There is a way you can avoid losing half of your stuff, through unseen aid. Which has a 30% chance of happening when you respawn at an alter, which acts as a checkpoint in this game. There is another catch though, the more you die and resurect, the more that percentage can go down, first to 15% then it just gets lower and lower. This is know as dragon rot, and the more you resurect, the more it spreads throughout the world. The resurection feature also adds interesting new ways to achieve your goal. When you die you get a chance to stand back up and keep fighting. But you must have enough resurective power, which is obtained by killing anything. This mechanic is so good, and it makes the game stand out in a really interesting way. Resurection also plays a big part in the story, so it really feels at home, and planned out. In other words, a welcome addition.
This games story design deserves to be seen as well. It does not shove it in your face, but if you are not paying attention, you can miss it. The story is not the best ever, don't get me wrong. But in a world where story seems to come second to most games, this one is solid. The world also deserves good praise, while it doesn't connect to itself as well as games like DarkSouls. The world is also beautiful to look at and really nails the dark, isolated feel that they were going for. The world is beautiful, but also sad and lonely. The world design is solid and it always supports the grappiling hook feature they have put in, making it so there are a few ways to traverse the world, and you can even use it to smite a few enemies. While I would liked to have seen the grappiling hook used more for combat, it is still a neat feature.

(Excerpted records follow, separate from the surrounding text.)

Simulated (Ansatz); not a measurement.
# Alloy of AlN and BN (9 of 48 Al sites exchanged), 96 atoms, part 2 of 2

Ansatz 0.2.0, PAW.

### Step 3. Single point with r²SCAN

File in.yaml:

The game does use some mini bosses twice and it is kinda disapointing, when they could have come up with a few more crazy creatures to improve their roster. The game could have also used a few more bosses, making the game a bit longer. But depending on certain choices you make in the game, you can face enemies and bosses some players will miss. The boss combat is pretty good in the game though and some of the fights have such epic, cinematic feelings that really put a smile on your face as you face off against a deadly foe. The only real problem with some of the bosses is how common having two phases is, it almost feels like you should expect at least two phases to every boss fight, and that can hurt the suprise when the creature you just desroyed gets back up and keeps on going.
Overall, this game is worth playing. If you are really scared of big bad Sekiro, I would wait for a sale, but it is a good one, and it will take up a lot of time to get good at, but remember it is never impossible and anybody in the world could beat it if they really wanted to.